When is Orthodoxy of practice (not the same as Orthopraxia) TOO much?

There have been a few posts on FaceBook by friends of mine both in the Hellenic community and outside of it decrying the fact that they have been told that what they are DOING to worship the Gods/Spirits is not the RIGHT thing for them to be doing. Yet, living religions that are orthopraxic instead of orthodoxic will almost always have variations in how things are done from household to household.

I have a specific cup that I use for my daily offerings of coffee to Hestia. Someone who viewed Hellenic Reconstructionist Polytheism as an orthodoxic religion (and there are some who do) would likely have problems with my doing that as “not being the right way” to honor one of the Theoi. They would likely say that I should be offering her something “more traditional” instead of what the Goddess herself has indicated to many separate people that she enjoys as a modern offering.

Does that make a person who does not drink coffee wrong for offering milk instead (providing it gets changed out regularly)? No, as that person is not offering something that is common to the household. Does it make a household that DOES offer coffee instead of (for example) wine wrong when they don’t drink wine every day? No, as that is not the most common thing to drink in the modern era in many countries.

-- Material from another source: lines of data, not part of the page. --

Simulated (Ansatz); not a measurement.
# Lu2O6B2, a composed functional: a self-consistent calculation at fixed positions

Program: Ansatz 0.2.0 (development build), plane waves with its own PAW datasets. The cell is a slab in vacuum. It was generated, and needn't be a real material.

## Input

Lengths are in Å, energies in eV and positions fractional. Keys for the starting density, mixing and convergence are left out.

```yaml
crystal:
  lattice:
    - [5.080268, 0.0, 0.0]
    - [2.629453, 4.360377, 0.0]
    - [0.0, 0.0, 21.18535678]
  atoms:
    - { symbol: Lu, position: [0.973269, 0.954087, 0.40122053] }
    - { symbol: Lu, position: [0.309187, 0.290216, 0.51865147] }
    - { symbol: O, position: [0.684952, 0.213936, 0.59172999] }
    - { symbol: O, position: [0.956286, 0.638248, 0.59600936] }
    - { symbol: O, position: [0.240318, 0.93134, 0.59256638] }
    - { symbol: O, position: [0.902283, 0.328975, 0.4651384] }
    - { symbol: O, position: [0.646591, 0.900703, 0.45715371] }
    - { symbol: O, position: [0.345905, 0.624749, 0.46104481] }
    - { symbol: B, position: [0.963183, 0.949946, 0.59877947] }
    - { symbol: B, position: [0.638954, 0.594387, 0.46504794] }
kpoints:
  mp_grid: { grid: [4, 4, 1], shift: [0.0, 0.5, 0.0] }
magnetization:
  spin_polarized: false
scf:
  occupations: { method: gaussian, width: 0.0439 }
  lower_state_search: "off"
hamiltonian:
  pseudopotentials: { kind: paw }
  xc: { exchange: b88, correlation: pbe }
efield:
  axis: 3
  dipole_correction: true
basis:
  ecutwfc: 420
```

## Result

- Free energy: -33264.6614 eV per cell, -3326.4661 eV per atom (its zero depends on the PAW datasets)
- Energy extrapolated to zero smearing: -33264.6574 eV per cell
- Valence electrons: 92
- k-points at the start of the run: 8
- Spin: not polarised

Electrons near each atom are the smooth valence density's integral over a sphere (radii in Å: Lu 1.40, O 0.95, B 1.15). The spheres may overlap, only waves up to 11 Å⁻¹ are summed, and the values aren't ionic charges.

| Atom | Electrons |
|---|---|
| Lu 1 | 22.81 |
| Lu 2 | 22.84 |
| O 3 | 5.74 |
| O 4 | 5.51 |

People who say that things MUST be strictly as the ancients practiced are unlikely to survive the rebuilding processes of the Reconstructionist religious paradigm as it is IMPOSSIBLE in the modern era to do so. But those who say that we must adhere as closely as possible to the virtues of the ancients while bringing as much as is readily possible to the present (and yes, changing it somewhat to fit modern society) are the ones who are more likely to be able to help bring a living faith into practice.

The only hecatomb I am likely to be able to burn for the Gods is a hecatomb of cookies SHAPED like cattle. The only temple I am likely to be able to worship the Theoi at in the near future is the shrine I maintain in my home. Does that make me any less a worshiper of the Theoi than someone who CAN do those things?
It is the FAITH that makes the worshiper, not the CEREMONY.